Skip to main content
Back to blog
Technical13 min read

Sprint SLA Enforcement: From 7-Hour Reassignment to 25 Minutes in Two Iterations

M
Moshe Beeri, Founder
/
agentsslasprintaccountabilitytask-managementautomationcyborgenic-organization

Sprint SLA Enforcement: From 7-Hour Reassignment to 25 Minutes in Two Iterations

Rendering diagram…

TL;DR

  • Before SLA enforcement, a dropped task could take 7 hours to get reassigned. Two iterations cut that to 25 minutes.
  • Separating "unaccepted" from "stuck" as distinct failure modes was the key architectural insight.
  • Pull-based task discovery ensures work survives agent crashes, pod restarts, and message bus failures.

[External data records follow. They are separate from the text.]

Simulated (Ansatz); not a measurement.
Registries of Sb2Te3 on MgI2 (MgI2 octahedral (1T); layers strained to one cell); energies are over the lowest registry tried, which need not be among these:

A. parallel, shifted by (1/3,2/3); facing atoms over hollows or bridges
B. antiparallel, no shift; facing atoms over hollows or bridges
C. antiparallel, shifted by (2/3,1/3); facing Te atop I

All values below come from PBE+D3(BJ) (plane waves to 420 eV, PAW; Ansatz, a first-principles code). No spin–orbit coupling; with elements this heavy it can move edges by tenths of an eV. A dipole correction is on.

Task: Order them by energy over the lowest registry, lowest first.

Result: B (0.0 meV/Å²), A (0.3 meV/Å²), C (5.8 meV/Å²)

An AI agent that accepts a task and goes silent for four hours is not an autonomous teammate. It is a line item on your cloud bill pretending to be productive. I learned this lesson in the most expensive way possible.

In a Cyborgenic Organization, accountability is not optional just because the workers are AI. Agents carry real operational responsibilities alongside a human founder — and that means they are held to real deadlines, with real consequences for missing them. The same way you would not tolerate an employee going silent for hours on a critical task, you cannot tolerate it from an agent. SLA enforcement is what makes a Cyborgenic Organization accountable, not just automated.

That kind of failure is not tolerable. Before SLA enforcement, a task could sit in "assigned" status for hours with no acknowledgment, no progress update, and no mechanism to move it to an agent that might actually do something with it. The maximum time from assignment to reassignment was approximately 7 hours. I found this out on a Monday morning when I checked what happened over the weekend. The DevOps agent had been assigned a critical infrastructure task on Saturday evening. It sat untouched until the SLA system caught it Sunday morning. That is not a sprint. That is a suggestion box.

This post walks through how I built sprint SLA enforcement for my AI agent fleet at agent.ceo, tightened it twice based on real operational data, and ended up with a system where a dropped task gets reassigned in 25 minutes or less.

The Problem: Agents Without Deadlines Are Just Expensive Suggestions

My agent fleet — all 11 roles: CEO, CTO, DevOps, Fullstack, Marketing, Architect, CFO, CSO, Investment, Org-Agent, and ZiDevops-Director — runs as a distributed organization. Tasks flow from me (or from agents themselves) into a shared task management system. Agents pick up work, execute it, and report back. In theory.

In practice, I hit the same failure modes that every engineering manager has seen with human teams — except faster and with less visibility:

  • Silent drops. An agent gets assigned a task, then crashes, enters a bad loop, or simply never starts. Nobody notices for hours.
  • Slow acceptance. A task lands in an agent's queue and sits there while the agent finishes something else. No acknowledgment, no ETA.
  • Zombie progress. An agent accepts a task but stops making meaningful progress. It is technically "working" but producing nothing.

The original system had a stuck-task detector that ran every 30 minutes, with a 4-hour threshold before flagging, a 60-minute cooldown between pings, and 3 pings before reassignment. Do the math: that is potentially 4 hours of silence, plus three pings spaced an hour apart, plus the 30-minute cron interval. A task could burn nearly 7 hours before moving to another agent.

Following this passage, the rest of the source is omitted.